The French government has summoned officials from social networking giant Facebook following claims the social network breached the privacy of its users.
Reuters reports that two French ministers have intervened in the matter following a series of reports on the issue, and called for "clear and transparent explanations".
A number of Facebook users, primarily drawn from France, the UK and the US, have complained that their private messages from 2007 to 2009 were displayed on their timeline.
Mark Zuckerberg, Facebook's founder and chief executive, was hit by the bug. His profile showed a message to a friend that said "2009 is going to be a huge year".
Facebook has previously denied the allegations, saying that the displayed messages were merely public posts from an early iteration of the site when the options to comment and like were not available.
A spokesperson from the company said: "Our engineers investigated these reports and found that the messages were older wall posts that had always been visible on the users' profile pages.
"Facebook is satisfied that there has been no breach of user privacy."
The company contended that it was technically impossible for private messages and public posts to get mixed since they were treated differently.
However, tech publication The Next Web has alleged that more users from across the globe have since seen their private messages reach unintended audiences.
"There are messages I've got on my wall that are most definitely private messages! From 2006 all the way up to 2012," wrote Poppy Dinsey, owner of fashion social network What I Wore Today.
Facebook faced similar allegations of privacy breach in 2011, but maintains that the issues turned out false following investigations.

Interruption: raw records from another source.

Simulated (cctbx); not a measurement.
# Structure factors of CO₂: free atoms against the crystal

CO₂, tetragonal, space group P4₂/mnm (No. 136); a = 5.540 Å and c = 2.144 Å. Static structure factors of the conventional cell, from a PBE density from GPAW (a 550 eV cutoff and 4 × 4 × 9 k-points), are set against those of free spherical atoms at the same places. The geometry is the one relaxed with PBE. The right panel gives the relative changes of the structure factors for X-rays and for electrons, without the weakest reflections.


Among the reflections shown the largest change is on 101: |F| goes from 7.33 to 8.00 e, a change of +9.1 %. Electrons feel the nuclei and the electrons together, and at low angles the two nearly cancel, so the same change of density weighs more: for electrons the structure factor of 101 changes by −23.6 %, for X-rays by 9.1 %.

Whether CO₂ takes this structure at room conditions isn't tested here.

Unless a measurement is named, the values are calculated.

The Guardian reports that the Timeline feature of Facebook was recently introduced in France, and this could be the reason for the outcry.
Shares Fall Again
Meanwhile, the company's shares have fallen nearly 11 percent on Wall Street after US financial publication Barron's suggested that the stock is worth only $15, less than half the $38 floatation price.
"Facebook's 40% plunge from its initial public offering price of $38 in May has millions of investors asking a single question: Is the stock a buy?," Barron's said.
"The short answer is 'No.' what are the shares worth? Perhaps only $15," it added.